Originators: Aradhana Narula Tam and Philip J. Lin (presented by Jennifer Wise - REGS 2010)
Definitions: A graph is k-trail-ordered if any list v0,&hellip,vk of k+1 distinct vertices can be visited in order by a trail (i.e., a walk with no repeated edges). The visits to these vertices need not be immediately consecutive on the trail. Similarly, a graph is k-circuit-ordered if any list v1,&hellip,vk of k distinct vertices can be visited in order by a circuit (i.e., a closed trail).
Background: This problem arose in the context of a wavelength assignment problem in a WDM optical network. In the desired trail or circuit, each vi may appear repeatedly, as long as somewhere in the ordered list of vertices along the trail or circuit the listed vertices appear in that order.
Question 1: Is every k-edge-connected graph also k-trail-ordered? If not, then what is the least value f(k) such that every f(k)-edge-connected graph is k-trail-ordered?

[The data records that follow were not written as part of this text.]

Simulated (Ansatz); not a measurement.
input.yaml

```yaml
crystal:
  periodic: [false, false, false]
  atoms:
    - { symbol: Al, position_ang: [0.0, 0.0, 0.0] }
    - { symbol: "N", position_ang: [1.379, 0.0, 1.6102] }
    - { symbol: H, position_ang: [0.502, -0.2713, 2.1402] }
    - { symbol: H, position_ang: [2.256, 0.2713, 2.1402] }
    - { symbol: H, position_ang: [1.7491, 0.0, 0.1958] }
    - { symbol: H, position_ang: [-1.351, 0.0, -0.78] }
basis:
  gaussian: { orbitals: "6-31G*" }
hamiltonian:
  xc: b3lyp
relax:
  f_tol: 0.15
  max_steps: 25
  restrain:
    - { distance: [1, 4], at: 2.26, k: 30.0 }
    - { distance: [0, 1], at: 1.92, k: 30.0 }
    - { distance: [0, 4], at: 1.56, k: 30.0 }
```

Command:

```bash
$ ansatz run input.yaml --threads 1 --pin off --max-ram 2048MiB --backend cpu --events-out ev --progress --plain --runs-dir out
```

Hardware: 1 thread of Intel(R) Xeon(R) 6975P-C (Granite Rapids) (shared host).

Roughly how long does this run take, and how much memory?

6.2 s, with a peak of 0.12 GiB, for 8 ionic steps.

Comments: Whitney's Theorem on edge-disjoint paths yields f(2)=2, as desired. In [NLM] it was proved that f(3)=3. Pfender observed that a result of Okamura [O] implies that f(k)=k when k is even, and consequently f(k) ≤ k+1 when k is odd. Therefore, it remains to decide between k and k+1 when k is odd. Since adding a twin of a vertex does not reduce the edge-connectivity, any edge-connectivity that guarantees k-trail-ordered also guarantees k-circuit-ordered. For odd k, perhaps it is easier to prove the weaker result that k-edge-connected graphs are k-circuit-ordered than to show that f(k)=k.
Question 2: Does being k-trail-ordered imply being k-circuit-ordered? Or vice-versa, excluding complete graphs?
Comments: A stronger condition than k-circuit-ordered is k-ordered, in which the circuit for a list of k vertices is required to be a cycle (no repeated vertices); k-ordered graphs were introduced by Ng and Schultz and studied extensively in [FFGJL]. Every (k+1)-ordered graph is k-trail-ordered, but the connectivity condition guaranteeing a (k+1)-ordered graph is stronger than needed for k-trail-ordered graphs. For example, the square of the 8-cycle (adding the chords of length 2) is 4-connected but not 4-ordered. Perhaps analogues of other sufficient conditions for the k-ordered property hold for k-trail-ordered or k-circuit-ordered.
A yet stronger condition, implying all those above, is weakly k-linked, which requires that for every list s1,…,sk, t1,…,tk ∈ V(G), there exist edge-disjoint paths P1,…Pn such that Pi has endpoints si and ti for each i. Let g(k) be the least integer such that every g(k)-edge-connected graph is weakly k-linked. Thomassen [T] proved that g(k) is well defined and proved the lower bounds for his conjecture below:
Conjecture 3 (Thomassen): g(k)=k when k is odd, and g(k)=k+1 when k is even.
Comments: Okamura [O] proved that g(k)≤3k/2 and later that g(k)≤6k/5. Huck [H] proved that g(k) exceeds the value conjectured by Thomassen by at most 1. Hence Question 1 asks whether the threshold is just a bit smaller for the weaker property of being k-trail-ordered. Huck's result is another way to conclude f(k)≤k+1 when k is odd.
Question 4: What graphs are k-trail-ordered (or k-circuit-ordered) but not weakly-k-linked?
References:
[FFGJL] J.R. Faudree, R.J. Faudree, R.J. Gould, M.S. Jacobson, L. Lesniak, On
k-ordered graphs, J. Graph Theory 35 (2000) 69-82.
[H] Huck, Andreas;
A sufficient condition for graphs to be weakly k-linked.
Graphs Combin. 7 (1991), no. 4, 323.351.
[NLM] A. Narula-Tam, P. J. Lin, E. Modiano, Efficient routing and wavelength
assignment for reconfigurable WDM networks, IEEE J. Selected Areas Comm. 20
(2002) 75-88.
[O] H. Okamura, Paths in k-edge-connected graphs, J. Combin. Theory Ser.
B 45 (1988) 345-355.
[T] Thomassen, Carsten; 2-linked graphs.
European J. Combin. 1 (1980), no. 4, 371--378.